Improved stability of electron spins in qubits

(Nanowerk News) Calculation with electron spins in a quantum computer assumes that the spin states last for a sufficient period of time. Physicists at the University of Basel and the Swiss Nanoscience Institute have now demonstrated that electron exchange in quantum dots fundamentally limits the stability of this information. Control of this exchange process paves the way for further progress in the coherence of the fragile quantum states. The report from the Basel-based researchers appears in the scientific journal Physical Review Letters ("Intrinsic Metastabilities in the Charge Configuration of a Double Quantum Dot").
Double quantum dot
Double quantum dot: The three lower and upper contacts trap up to two individual electrons, the spin states of which form the quantum-mechanical information unit. The lateral contacts act as sensors.

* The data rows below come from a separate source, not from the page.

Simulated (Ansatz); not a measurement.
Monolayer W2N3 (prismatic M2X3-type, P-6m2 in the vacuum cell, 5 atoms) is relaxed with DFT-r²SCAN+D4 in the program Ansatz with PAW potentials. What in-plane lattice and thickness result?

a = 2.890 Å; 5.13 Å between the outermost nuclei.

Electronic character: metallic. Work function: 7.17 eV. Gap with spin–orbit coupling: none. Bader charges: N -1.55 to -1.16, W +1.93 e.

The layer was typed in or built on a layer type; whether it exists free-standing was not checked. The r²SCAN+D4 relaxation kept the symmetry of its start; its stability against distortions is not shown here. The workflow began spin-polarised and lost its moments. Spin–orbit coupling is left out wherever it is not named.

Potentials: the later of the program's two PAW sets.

The basic idea of a quantum computer is to replace the ones and zeros used in today’s bits with quantum states, or qubits. Qubits are units of information that not only assume the values zero and one, but in which zero and one are possible at the same time, and in any chosen combination, in the form of a quantum superposition. Qubits can, for example, be implemented using the spins of individual electrons held in nanoscale structures made of semiconducting material, known as quantum dots. By exploiting quantum-mechanical principles such as superposition, a quantum computer can achieve enormous processing speeds – but only if the electron spins persist for long enough.
In recent years, it has been possible to extend this so-called coherence time to over a millisecond, thanks to the successful reduction of interference caused by nuclear spins. Thus, the search for other factors that affect the stability of the electron spins increased in importance.
Discovery of electron exchange
Physicists at the University of Basel and the Swiss Nanoscience Institute have now established that qubits’ coherence is limited by a process in which individual electrons are exchanged between a quantum dot and an external reservoir. The reservoir represents a type of electrode that is in contact with the quantum dot and is required for the measurements.
The researchers, led by Professor Dominik Zumbühl, observed that thermal excitation prompts an electron to jump from the quantum dot into the reservoir, and that shortly thereafter an electron jumps from the reservoir into the quantum dot.
This exchange creates a short-lived charge state, which the researchers in Basel have now been able to demonstrate for the first time with a charge sensor. The exchange process also leads to a randomizing of the electron spins, through which quantum information is lost.
Fundamental process for coherence
Based on the experimental observations, the researchers were able to significantly extend the existing theoretical description of double quantum dots, which can contain two electrons. They also succeeded in influencing the intensity of the temperature-dependent exchange process by cooling the electrons down to 60 millikelvins. At the same time, the process was slowed and the stability of the spins prolonged by changing the voltages at the entrances, or gates, to the quantum dot.
An understanding and control of this exchange process, which is fundamental to quantum dots, paves the way for further progress in qubit coherence. At the same time, it opens the way to a quick generation of desired spin states in quantum dots.
Implementation of a theoretical concept with Basel roots
This approach, whereby quantum dots in semiconductors are exploited in order to use the spin of an individual electron as a qubit, can be traced back to Prof. Daniel Loss of the University of Basel and the American physicist David DiVincenzo. Their concept, which they originally presented in 1998, has the potential to allow the creation of quantum computers with a large number of connected spin qubits. The current study was carried out in collaboration with researchers from the University of St Andrews (GB) and the University of California, Santa Barbara (US).